TRANSCEND MEMBERS, 16 Nov 2020

René Wadlow – TRANSCEND Media Service

13 Nov 2020 – The recent armed conflict in Nagorno-Karabakh between Azerbaijan and Armenia has led to a flow of refugees toward Armenia and to a lesser extent toward Russia.  In addition, there have been persons displaced within Nagorno-Karabakh itself.  These refugee flows recall the earlier refugee exodus and displacement of populations, mostly Azeri from Nagorno-Karabakh during the 1992-1994 conflict which led to the independent status of the largely Armenian-populated Karabakh.  Before the war started in 1992 as part of the breakup of the Soviet Union, there had been an exodus, estimated as 300,000 Armenians who had been working in the oil industry who left Azerbaijan.  Nearly the same number, 250,000 Azeri left the Soviet Republic of Armenia.

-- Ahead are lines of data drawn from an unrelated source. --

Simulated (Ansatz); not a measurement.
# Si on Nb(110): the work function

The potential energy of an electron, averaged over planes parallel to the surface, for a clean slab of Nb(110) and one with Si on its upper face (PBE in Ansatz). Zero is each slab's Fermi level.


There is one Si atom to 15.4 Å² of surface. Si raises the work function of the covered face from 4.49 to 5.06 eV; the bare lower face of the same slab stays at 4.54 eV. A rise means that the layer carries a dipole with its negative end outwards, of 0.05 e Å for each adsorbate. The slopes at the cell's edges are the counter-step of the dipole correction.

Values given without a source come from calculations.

In addition to the fighting in Nagorno-Karabakh, there has just begun on 4 November 2020 an armed conflict between the forces of the central government of Ethiopia and the semi-autonomous province of Tigray.  There are already a good number of refugees going to neighboring Sudan as well as persons going to other provinces within Ethiopia.  There is a real danger that the violence will spread as some of the other 10 semi-autonomous provinces into which Ethiopia is structured support the Tigray position on greater autonomy within the federal system.  Despite the ethnic overtones of the conflict, some believe that much of the animosities were created by irresponsible and inflammatory propaganda that blamed the country’s problems on a scapegoat ethnic group.

While international humanitarian law concerning refugees is clearly set out in the refugee conventions ratified after the Second World War, the status of the internally displaced is less clear although there has been growing attention within the U.N. system to the internally displaced. (1)  The U.N. World Food sProgramme has responsibility for food aid, but both Nagorno-Karabakh and Tigray are difficult to reach.  For the moment, communications with Tigray have been cut.  Thus, it is difficult to map the needs.  Even before the fighting began, there were real food shortages in Tigray.  Much of the Horn of Africa such as Somalia, Sudan and Uganda has been impacted by armed conflict with refugees and internally displaced persons.

Prolonged displacement of persons can lead to a breakdown of society and an increase in gender-based violence and violence against children.

In both Nagorno-Karabakh and Ethiopia, there has been a history of conflict and failed efforts at mediation and other forms of conflict resolution.

It is certain that there are no easy solutions to the problem of mass exodus.  There will have to be complex changes in attitudes and values so that we see ourselves as world citizens with a joint responsibility to care for the population of the Planet.  The world community needs to develop more adequate early warning systems so that preventive action can be undertaken before the outbreak of destructive violence.  Peace needs peacemakers; there is a need to train more adequate humanitarian workers so as to be able to draw more quickly upon those individuals with the necessary skill and experience.

NOTE:

See Roberta Cohen and Francis M. Deng (Eds) The Forsaken People: Case Studies of the Internally Displaced (Washington, DC: Brookings Institution Press, 1998)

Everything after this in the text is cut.